FIFTH AMENDMENT TO EMPLOYMENT AGREEMENT

          FIFTH AMENDMENT dated as of December ___, 2008 (this “Amendment”) to EMPLOYMENT AGREEMENT dated as of                      , as amended (the “Agreement”) by and between TRW Automotive Inc. (the “Company”) and                                          (“Executive”).

          WHEREAS, in order to comply with Section 409A of the Internal Revenue Code of 1986 and the Treasury Regulations and related guidance promulgated thereunder, Executive and Company desire to amend the Agreement as set forth below.

          In consideration of the premises and mutual covenants herein, the parties agree as follows:

          1. Defined Terms. Capitalized terms used herein but not defined shall have the meanings assigned to them in the Agreement.

          2. Amendment to Section 4 of the Agreement . The [second from] last sentence of Section 4 of the Agreement is amended in its entirety, effective January 1, 2009, to read as follows:

“Any Annual Bonus declared by the Company shall be paid to Executive in the calendar year following the year to which it relates, as soon as administratively practicable following the determination of the Annual Bonus, but in no event later than March 15th of the calendar year following the year to which the Annual Bonus relates.”

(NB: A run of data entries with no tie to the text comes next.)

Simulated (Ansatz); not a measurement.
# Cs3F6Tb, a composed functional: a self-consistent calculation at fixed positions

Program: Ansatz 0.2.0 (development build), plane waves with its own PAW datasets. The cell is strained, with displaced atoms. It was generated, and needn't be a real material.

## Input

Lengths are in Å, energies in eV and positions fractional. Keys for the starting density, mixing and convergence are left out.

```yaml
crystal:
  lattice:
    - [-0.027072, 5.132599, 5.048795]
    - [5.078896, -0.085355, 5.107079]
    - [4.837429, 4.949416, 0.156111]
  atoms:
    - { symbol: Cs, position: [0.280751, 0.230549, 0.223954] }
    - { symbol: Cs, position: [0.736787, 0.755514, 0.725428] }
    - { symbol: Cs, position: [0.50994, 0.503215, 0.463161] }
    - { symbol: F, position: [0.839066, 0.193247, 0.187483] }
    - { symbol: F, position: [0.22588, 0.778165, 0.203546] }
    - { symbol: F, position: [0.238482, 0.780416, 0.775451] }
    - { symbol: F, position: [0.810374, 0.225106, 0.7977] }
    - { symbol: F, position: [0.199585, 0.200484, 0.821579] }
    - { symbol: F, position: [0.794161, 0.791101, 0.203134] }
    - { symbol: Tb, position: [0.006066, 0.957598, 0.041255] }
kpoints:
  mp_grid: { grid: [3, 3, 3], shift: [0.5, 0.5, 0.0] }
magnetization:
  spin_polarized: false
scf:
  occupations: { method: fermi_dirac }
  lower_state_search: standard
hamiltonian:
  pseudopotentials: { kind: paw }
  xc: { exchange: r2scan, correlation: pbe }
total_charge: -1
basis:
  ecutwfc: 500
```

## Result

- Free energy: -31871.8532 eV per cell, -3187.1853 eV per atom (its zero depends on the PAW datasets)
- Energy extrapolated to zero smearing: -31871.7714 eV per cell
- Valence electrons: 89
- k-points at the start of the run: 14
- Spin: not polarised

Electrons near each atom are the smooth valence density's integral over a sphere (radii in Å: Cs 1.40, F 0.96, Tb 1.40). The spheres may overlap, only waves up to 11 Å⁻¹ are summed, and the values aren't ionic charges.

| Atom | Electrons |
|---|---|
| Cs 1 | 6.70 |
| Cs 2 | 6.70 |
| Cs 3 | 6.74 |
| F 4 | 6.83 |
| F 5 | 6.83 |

          3. Amendment to Sections 5 and 6 of the Agreement . Sections 5 and 6 of the Agreement are each amended, effective January 1, 2009, by adding the following new sentence to the end thereof:

“To the extent any reimbursement or in-kind benefit provided herein is includable in Executive’s income, any such reimbursements or benefits shall be paid promptly to Executive in accordance with past practice (if any), but in no event later than December 31st of the year following the year in which Executive incurs the expense, and the amount of any reimbursement or in-kind benefit provided in one year shall not affect the amount of any such reimbursement or benefit provided in a subsequent year.”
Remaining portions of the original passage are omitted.